Others similarly reason that the First Amendment doesn't protect the wearing of symbolic armbands or Ku Klux Klan regalia, or the symbolic refusal to salute a flag. Judge Richard Posner concludes that "Nothing in the text of the Constitution, or in the eighteenth century understanding of freedom of speech, supports the proposition that prohibiting the burning of the flag infringes free speech," partly because "Burning a flag is not even 'speech' in a literal sense." (Because Posner is not a textualist or an originalist, however, he doesn't fault the Court's results in symbolic expression cases; rather, he correctly points out that the Court didn't support those results on textualist or originalist grounds, and argues — incorrectly, as I argue below — that those results can't be supported on such grounds.)

The Supreme Court has disagreed with the Bork/Hatch/Feinstein position, and has generally treated "inherently expressive" or "conventionally expressive" symbolic expression the same way spoken words and printed matter are treated. Symbolic expression, the Court has concluded, is basically functionally identical to expression through words, and should thus be treated the same: The two convey much the same messages through much the same mental mechanism, with much the same effects and for much the same speaker purposes. But are the Court's critics right, at least if one focuses on the text and original meaning of the First Amendment? Is the Court's doctrine here vulnerable to reversal given the Court's growing turn to original meaning analysis?

Even conservatives on the Court and elsewhere have usually shown little interest in revisiting the Court's general free speech/free press precedents, which now consist of many hundreds of cases, or in adopting some Framers' attitudes towards seditious libel or even offensive public speech generally. But returning the definition of "speech" and "press" to its original meaning might be feasible, and the call to return to this definition deserves to be considered.

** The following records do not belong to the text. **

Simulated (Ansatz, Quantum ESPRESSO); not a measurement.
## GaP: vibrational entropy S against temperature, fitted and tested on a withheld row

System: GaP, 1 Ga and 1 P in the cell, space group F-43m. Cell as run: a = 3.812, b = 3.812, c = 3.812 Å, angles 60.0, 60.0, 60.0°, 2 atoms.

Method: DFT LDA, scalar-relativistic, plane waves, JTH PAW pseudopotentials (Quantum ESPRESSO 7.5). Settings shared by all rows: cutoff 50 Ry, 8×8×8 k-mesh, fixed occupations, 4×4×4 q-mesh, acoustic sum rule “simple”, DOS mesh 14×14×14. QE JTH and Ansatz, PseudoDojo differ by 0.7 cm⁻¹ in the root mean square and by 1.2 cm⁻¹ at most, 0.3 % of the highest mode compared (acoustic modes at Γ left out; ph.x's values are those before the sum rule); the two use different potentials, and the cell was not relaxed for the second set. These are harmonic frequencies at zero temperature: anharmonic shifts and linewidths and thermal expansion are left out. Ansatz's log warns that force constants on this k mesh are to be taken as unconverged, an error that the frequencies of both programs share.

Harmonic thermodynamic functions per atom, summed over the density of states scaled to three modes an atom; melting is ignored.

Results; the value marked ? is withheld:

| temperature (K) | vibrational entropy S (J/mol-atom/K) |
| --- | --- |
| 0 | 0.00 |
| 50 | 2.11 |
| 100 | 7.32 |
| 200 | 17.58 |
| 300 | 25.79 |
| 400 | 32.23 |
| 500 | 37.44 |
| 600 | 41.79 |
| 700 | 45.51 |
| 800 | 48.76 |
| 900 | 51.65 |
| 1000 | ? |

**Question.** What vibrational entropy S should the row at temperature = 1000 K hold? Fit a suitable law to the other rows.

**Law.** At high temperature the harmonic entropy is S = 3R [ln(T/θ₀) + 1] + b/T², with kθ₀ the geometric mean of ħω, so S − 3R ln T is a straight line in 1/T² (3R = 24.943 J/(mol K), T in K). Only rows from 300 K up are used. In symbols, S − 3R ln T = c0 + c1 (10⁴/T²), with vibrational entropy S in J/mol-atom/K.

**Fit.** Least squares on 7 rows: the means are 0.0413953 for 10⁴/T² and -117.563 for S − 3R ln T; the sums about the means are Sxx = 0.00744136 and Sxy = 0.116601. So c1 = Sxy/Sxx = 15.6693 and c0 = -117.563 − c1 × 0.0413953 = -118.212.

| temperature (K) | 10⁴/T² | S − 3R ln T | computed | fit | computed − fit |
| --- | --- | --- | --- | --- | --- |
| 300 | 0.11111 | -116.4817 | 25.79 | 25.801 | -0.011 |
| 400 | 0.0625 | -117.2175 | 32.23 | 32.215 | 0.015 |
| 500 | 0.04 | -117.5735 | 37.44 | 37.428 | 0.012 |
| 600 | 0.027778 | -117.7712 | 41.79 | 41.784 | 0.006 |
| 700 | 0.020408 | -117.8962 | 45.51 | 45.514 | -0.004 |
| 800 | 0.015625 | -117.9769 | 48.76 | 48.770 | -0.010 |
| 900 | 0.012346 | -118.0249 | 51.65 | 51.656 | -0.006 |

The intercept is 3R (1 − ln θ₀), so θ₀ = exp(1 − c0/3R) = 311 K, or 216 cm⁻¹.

In this essay, I'll argue that the Court has had it right all along, and that the Court's critics are mistaken on originalist grounds. (The critics have not, to my knowledge, precisely defined their vision of what constitutes "speech," and in particular whether it's limited to spoken words — with "press" to cover printed words — or whether it is used more broadly to refer to all verbal expression but not to symbolic expression. My argument is that the original meaning of "the freedom of speech, or of the press" is broader than either of these definitions, because it covers conventionally expressive symbols as much as it covers verbal expression, whether spoken, handwritten, or printed.) The equivalence of symbolic expression and verbal expression is actually consistent with the First Amendment's original meaning:

1. Late 1700s and early 1800s courts treated symbolic expression and verbal expression as functionally equivalent when it came to speech restrictions, such as libel law, obscenity law, and blasphemy law. Symbolic expression, for instance, could be just as libelous as verbal expression.

2. This logic and tradition of equivalence extended to speech protections as well as speech restrictions. Paintings, liberty poles, and other symbolic expression (even outside the "press") appeared to be no less and no more protected than spoken and printed words. In fact, the first decision in any American court striking down government action on free speech or free press grounds (in 1839) treated symbolic expression and verbal expression as interchangeable.

3. And this equivalence of symbolic and verbal expression fit well with the original meaning of the First Amendment. Leading commentators St. George Tucker, Chancellor Kent, and Justice Joseph Story recognized that "the freedom of speech, or of the press" was tantamount to Madison's original draft of the clause: the "right to speak, to write, or to publish." And the term "to publish" included not just publishing printed works, but also publicly communicating symbolic expression, such as paintings, effigies, and processions.

I doubt the Framers of the First Amendment focused much on this issue: Then as now, symbolic expression was much less important than verbal expression (though, as I'll note shortly, it was still quite commonplace). But if you asked lawyers of the era whether symbolic expression was covered by the new provision, they would likely have answered "yes," as the sources I cite above suggest.

This doesn't tell us whether the Framers would have understood any particular form of symbolic expression, whether flag burning, liberty pole raising, armband wearing, or dancing, as constitutionally protected. Perhaps, for instance, they would have recognized a special exception for flag desecration, though I doubt it. Perhaps they would have concluded that some forms of expression, whether symbolic, printed, or verbal, were so likely to lead to breaches of the peace that they merited restriction; it's hard to tell. Perhaps some would have concluded that any subsequent punishments were permissible, so long as they were imposed by juries.

Perhaps they would also have concluded that symbolic expression is protected only against laws that target it precisely because of what it expresses, and not against generally applicable laws (such as public nudity laws) that incidentally cover expressive conduct. The original meaning of the First Amendment is in many ways hard to determine.

But in any event, in my experience many critics of the Court's symbolic expression cases don't seek a wholesale rejection of eighty years of broadly libertarian Supreme Court precedent on the freedom of speech. Rather, they criticize only the symbolic expression doctrine, which to them seems the most clearly inconsistent with text and original meaning, and which can be reversed without vast shifts in the law.

And on this narrow question — was symbolic expression understood as legally tantamount to verbal expression, and thus protectable by "the freedom of speech, or of the press" even when it wasn't published through spoken words or through printing? — the original meaning is comparatively clear. Seventy-five-year-old Supreme Court precedent and original meaning point in the same direction: Symbolic expression and verbal expression ought to be equally covered by the First Amendment.